Drop Bloom filters, bring back direct deletes

jammerdan · August 14, 2024, 4:07am

I don’t see what exactly causes the high load. Maybe it is a misunderstanding. Let’s try to solve that.
First of all I am under the impression that compared to the times you are mentioning, the satellite infrastructure has improved. So maybe it will handle it better today.
Second it is hard to imagine that the satellites can handle millions of requests for uploads, downloads etc. but cannot send out requests for deletion.
But even if that is the case, what I mean by direct deletes does not necessarily mean real-time. I would see that as optimal solution, but what I want to emphasize by direct deletes is to tell the node exactly which piece to delete and not have it scan all pieces to find the piece that should not be there.
It would be astounding to me if the satellites cannot provide that information.
Thirdly my understanding is that also the creation of the Bloom filter is a heavy process. If I remember correctly in the past we were always told that sending of more frequent Bloom filters is not possible as it is too heavy to run the required processes more often.
I can remember that there was issues with the client when direct deletes were in place, however if you read my suggestion that made clear that I am totally fine with an async operation so that the client receives a delete information as quickly as possible and the process goes on in the background. So there is no change in that.

Yes, you are right. I forgot about that the process on the node can make use of the lazy filewalker if not disabled. I have said that this is an option for async operation that should be available. But that’s not an argument against direct deletes. Direct deletes should still result in less Bloom filter creation, less retaining, less garbage, less trash and faster deletion.

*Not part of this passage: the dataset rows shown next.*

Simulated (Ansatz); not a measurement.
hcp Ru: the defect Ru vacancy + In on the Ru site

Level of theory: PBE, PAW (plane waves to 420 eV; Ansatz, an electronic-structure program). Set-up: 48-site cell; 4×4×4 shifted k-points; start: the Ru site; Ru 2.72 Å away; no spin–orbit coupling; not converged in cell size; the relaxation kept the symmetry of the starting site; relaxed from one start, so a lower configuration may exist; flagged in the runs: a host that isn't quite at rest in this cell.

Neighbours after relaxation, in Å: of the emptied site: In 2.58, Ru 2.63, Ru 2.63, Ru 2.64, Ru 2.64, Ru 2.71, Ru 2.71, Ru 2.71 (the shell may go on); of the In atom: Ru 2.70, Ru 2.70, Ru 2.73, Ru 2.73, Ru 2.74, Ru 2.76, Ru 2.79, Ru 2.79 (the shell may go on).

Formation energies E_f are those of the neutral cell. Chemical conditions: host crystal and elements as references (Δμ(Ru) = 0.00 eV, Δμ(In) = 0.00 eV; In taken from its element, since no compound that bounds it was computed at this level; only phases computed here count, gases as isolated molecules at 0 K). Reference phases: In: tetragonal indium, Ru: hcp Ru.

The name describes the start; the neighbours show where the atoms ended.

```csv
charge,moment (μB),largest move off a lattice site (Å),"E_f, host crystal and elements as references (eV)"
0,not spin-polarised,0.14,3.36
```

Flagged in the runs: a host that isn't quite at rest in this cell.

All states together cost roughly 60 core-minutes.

But why? You are basically saying the system can handle uploads and downloads in real-time but not a deletion request. This does not make sense to me because I don’t see a difference to an upload or download request and satellites receive millions of those and can obviously handle them.
I also don’t see why the satellites or the client have to wait for anything, as said, direct delete does not necessarily mean real-time:
Customer sends deletion request to satellite. For the customer side we could stop here. As soon as the request for deletion is received, we can signal the customer that the file is deleted. The process can go on in the background carried out by the satellite.
However an idea to reduce load for the satellite, what the satellite can do, similar to upload or download requests, provide a list of IPs and pieces to the client. With that list, the client can contact the nodes directly with the deletion request. Again, it is my understanding, that this is exactly what we are doing when a client wants to upload or download.
Even here I think we don’t have to wait for anything as long as we can make sure that the process can go on in the background. It would be enough that the client sends out the wish for deletion and the node acknowledges that it has received that request and put it in a queue (expiry database). From there it can fulfill the request independently exactly like it deletes pieces that have their expire stored in the expiry database. For that we also do not need any client connection.
Same goes for deletion requests that come from the satellite. We do not have to wait until the piece is finally deleted we only transmit the request to the node.
When the node finally deletes it it should create an order file and send that to the satellite. This serves as receipt that the file has been deleted. Then the satellite can mark it in the database as gone.

At least this is the way I see it.

That’s directly related to the trash unpaid discussion. Of course one benefit would be to reduce the large amounts of unpaid garbage. Imagine Storj would have to pay $10/TB for that. I am sure you would find a different solution very quickly.

No, I don’t think so. The context was about the question of whether direct deletes cause the same amount of work as the usage of Bloom filters. And obviously, you have criticized in the past that Bloom filters consume a lot more IOPS. So, Bloom filters seem to have that as a general disadvantage over direct deletes. That’s also why you are trying to mitigate that with the new cache. However, this does not change the inherent disadvantage of Bloom filters which was the point I was trying to make.